Posted March 12, 20178 yr I am purchasing this home and it has a bridge as the front portion of the driveway that goes over a small lets call it a creek. In the pics you can see that the right wingwall is broken off the approaching abutment. The bridge is solid concrete and not sure what era it was built. Property started being lived on in 1900s and then house rebuild in 85 and then updated in 93. I have drove over the bridge in my town and country and other than the scrape from the dip had noticed no "bowing" or "softness of any kind. I just was wondering if anyone does this kind of work with wingwalls and abutments.
March 12, 20178 yr Author Clearly i know my van and my family is not a cement truck or uhaul or a heavy vehicle but just mentioned to make note.

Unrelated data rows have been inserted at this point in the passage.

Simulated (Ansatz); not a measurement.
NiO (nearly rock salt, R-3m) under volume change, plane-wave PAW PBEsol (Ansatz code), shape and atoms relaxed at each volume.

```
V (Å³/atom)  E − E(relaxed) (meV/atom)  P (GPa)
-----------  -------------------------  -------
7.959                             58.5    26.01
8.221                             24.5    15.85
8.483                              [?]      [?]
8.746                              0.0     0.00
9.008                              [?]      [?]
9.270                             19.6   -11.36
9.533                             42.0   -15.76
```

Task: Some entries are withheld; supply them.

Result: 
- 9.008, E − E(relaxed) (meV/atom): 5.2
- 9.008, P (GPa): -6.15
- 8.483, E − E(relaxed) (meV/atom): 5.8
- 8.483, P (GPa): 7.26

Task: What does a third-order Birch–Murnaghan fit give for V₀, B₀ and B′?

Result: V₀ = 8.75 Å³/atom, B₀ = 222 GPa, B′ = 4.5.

March 12, 20178 yr The unfortunate thing here is due to regulatory and insurance issues, you will have to have it inspected and repaired/replaced via local contracting, so it's best to just go that route versus asking us. You'll be amazed at how stupid some of the codes are, especially when a body of water is concerned. I looked at a house with a creek running through it once and I was required to have several inspections in addition to the normal home inspections you get before I could even make an offer. I don't know how it is where you live, but here, the burden is on the buyer, not the seller.
March 12, 20178 yr Author Ya i talked with a few local contractors and told me as of now its structuraly sound only issue is the wingwall allowing the earth to slip away down the side. Everything will be done to code just figured see if anyone had any ideas on how to repair the wingwall and i was going to throw a few ideas with the contractors i have and come up with the "cheapest" safest route. I am not taking the sole advice from anyone on here just seeing if maybe we got some engineers like jay-c76 that may have come across a repair like this and can give me some professional experience knowledge.
March 12, 20178 yr Popular Post Engineer? The closest I ever came to being an engineer was the train set I had as a kid!
March 13, 20178 yr In the engineering world, I've done work on bridges but only on cable stay ones. Non-contact tension measurements in the cables themselves. Amusingly it is an NVH measurement, but with a different purpose in the analysis of the results. Wish I could help here, but it'd just be a red neck solution of sorts
March 13, 20178 yr Redneck solutions! Exactly what I gave him and he called me an engineer! Lmao I told him get an old charger paint it orange, place a pile of dirt, & yeeeehaaaawwww!
March 13, 20178 yr Admin Neither of my cars could make it over, they would get high sided on the end haha.
March 13, 20178 yr 15 minutes ago, Aaron Clinton said: Neither of my cars could make it over, they would get high sided on the end haha. Even looks like my Escalade would drag it's chin. It won't clear parking curbs either though.
April 15, 20178 yr Author So found out yesterday there was never a wingwall on the bridge. Old man built it by hand 80 years ago and i guess when he got to that wall he just said eff it. Talked with an engineer here about what to do and now have my plan of attack. I appreciate you guys taking the time to help and look. Thank you SSA.